Without time spent trawling through this archive, the book I have just published – Touchstones: John McGahern’s Classical Style (Liverpool University Press, 2016) – could not have been written. Hours, days, weeks and months spent with the papers helped clarify, confirm, and, from time to time, inspire, many of my thoughts on his methods and writing practices. Every one of my chapters benefits in some way from that work. Sometimes it was a case of simple immersion -- allowing oneself to marinade in draft after draft of a story (there are 23 drafts of Christmas for instance) or passage from a novel so that one enters into imaginative and aesthetic sympathy with the writer. On other occasions the days spent going through these drafts would throw up fresh, new ways of thinking about a text. So, for instance, the realisation that Joe Ruttledge of That They May Face the Rising Sun was at one time named -- however unlikely it may seem -- Walter Domino, confirmed for me that Yeats’s great dialogue and poetic statement of his doctrine of the mask, “Ego Dominus Tuus”, was a key part of the pattern that made up the novel’s overall texture. Or, in the case of the short story Bank Holiday, the discovery that the book that so fascinates the narrator at the beginning of the story is Paolo Vivante’s The Homeric Imagination, helped bring ideas of epic time further out into the open.
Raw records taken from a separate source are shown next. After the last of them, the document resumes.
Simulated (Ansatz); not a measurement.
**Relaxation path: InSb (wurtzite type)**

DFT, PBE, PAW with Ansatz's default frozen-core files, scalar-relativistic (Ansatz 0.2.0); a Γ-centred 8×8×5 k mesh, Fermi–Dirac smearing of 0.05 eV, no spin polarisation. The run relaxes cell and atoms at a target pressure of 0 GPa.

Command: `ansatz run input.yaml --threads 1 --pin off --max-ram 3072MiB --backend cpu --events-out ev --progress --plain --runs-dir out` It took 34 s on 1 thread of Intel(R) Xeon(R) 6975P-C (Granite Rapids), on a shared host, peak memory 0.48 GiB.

For the purposes of illustration, I’ll look closely at two examples of how nuggets hidden among the papers changed the way I had to think about McGahern. The first crucial influence to be considered is WB Yeats. Thinking of the censorious and anti-intellectual Ireland in which he grew up, McGahern recalls the very profound impression left on him by the realisation that he had at least one Irish literary forebear who had risen above it all:

The more we read of other literatures, and the more they were discussed, the more clearly it emerged that not only was Yeats a very great poet but that almost singlehandedly he had, amazingly, laid down a whole framework in which an indigenous literature could establish traditions and grow.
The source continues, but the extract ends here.